Quote:Took 2 yrs for the report to come out where we already know who was responsible for this disgusting mess. What's next? Another report to come out in 2012 to tell us there was a oil spill in the gulf?
@JPB,
It was a snowball rolling downhill JP and anybody who tried to stop it before it came to rest would have been thrown out of office. Then it got too big to stop. Some are now saying that the banks are too big to fail and too big to save.
It could easily have been avoided by making credit much more difficult but that would have caused unemployment, deflation and offshore homes for the funds. Growth requires "funny money". There is insufficient real money. Double entry book-keeping evolved into all the wierd and wonderful things known as financial instruments.
But the report doesn't blame the people. How nice. It doesn't blame media and big business for making people want things to bolster their self esteem.
The regulators, the managers and Wall Street are easy targets. Possibly don't command more than half a million votes.
@spendius,
Don't fall over, spendi, but I agree with you. Unparalleled greed at all levels and the willingness to live on credit - again at all levels - is the cause.
@JPB,
I don't dismiss the possibility that it was engineered on purpose.
@JPB,
Interesting article, JPB. Thanks for linking to it here.
This just in...
The Times is reporting that a state oversight board has taken over administering the finances of Nassau County NY. It is described as a wealthy but highly taxed county. It's annual budget is now $2.6Bn and it is on track to run a $350Mn deficit.

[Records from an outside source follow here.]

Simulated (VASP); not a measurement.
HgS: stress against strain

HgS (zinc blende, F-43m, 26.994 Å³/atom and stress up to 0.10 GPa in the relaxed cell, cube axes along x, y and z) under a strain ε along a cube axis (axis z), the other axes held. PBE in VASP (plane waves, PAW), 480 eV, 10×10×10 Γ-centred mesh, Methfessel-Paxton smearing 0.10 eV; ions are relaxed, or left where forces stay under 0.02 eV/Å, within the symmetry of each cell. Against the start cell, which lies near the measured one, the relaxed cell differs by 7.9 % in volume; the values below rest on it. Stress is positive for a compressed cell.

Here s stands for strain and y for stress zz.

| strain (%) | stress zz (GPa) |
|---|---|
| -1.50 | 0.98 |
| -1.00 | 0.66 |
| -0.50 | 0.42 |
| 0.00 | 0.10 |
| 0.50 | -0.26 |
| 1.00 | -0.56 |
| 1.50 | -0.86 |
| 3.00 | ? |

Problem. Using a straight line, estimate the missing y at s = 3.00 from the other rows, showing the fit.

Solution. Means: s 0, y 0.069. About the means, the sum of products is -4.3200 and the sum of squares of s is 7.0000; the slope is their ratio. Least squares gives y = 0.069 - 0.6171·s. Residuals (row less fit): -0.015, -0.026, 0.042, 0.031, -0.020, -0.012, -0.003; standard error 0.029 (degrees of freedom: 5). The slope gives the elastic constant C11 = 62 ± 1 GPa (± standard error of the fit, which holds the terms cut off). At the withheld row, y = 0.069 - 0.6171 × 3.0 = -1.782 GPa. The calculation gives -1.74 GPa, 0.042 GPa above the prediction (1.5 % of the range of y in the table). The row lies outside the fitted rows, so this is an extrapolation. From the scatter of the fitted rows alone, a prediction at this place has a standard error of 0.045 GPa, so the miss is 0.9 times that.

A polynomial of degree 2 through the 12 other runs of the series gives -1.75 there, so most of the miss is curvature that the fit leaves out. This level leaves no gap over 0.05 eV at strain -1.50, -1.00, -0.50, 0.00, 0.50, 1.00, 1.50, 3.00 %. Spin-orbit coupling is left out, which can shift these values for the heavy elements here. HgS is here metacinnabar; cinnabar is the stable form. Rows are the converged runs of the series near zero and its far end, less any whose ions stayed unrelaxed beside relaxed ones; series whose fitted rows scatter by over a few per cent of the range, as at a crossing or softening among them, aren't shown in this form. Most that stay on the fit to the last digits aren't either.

The board will be able to control the budget, labor contracts, borrowings and any financial commitments.
I am reporting this because as we have opined here before, this kind of crisis is likely to occur in many state and local governments.
@realjohnboy,
That may be true, but it's still going to be a struggle for all levels of government, because of the difference in their politics.
@spendius,
The truth can be simple at times. I think you are correct! Now if we can get people to se the difference between political science and political engineering we may be able to advance
@reasoning logic,
We do need at better explanation than that it happened while they were all sleepwalking.
@spendius,
Many events, on retrospective (and leisurely) analysis are found to be predictable or preventable, but which in the record of history are only very rarely either predicted or prevented.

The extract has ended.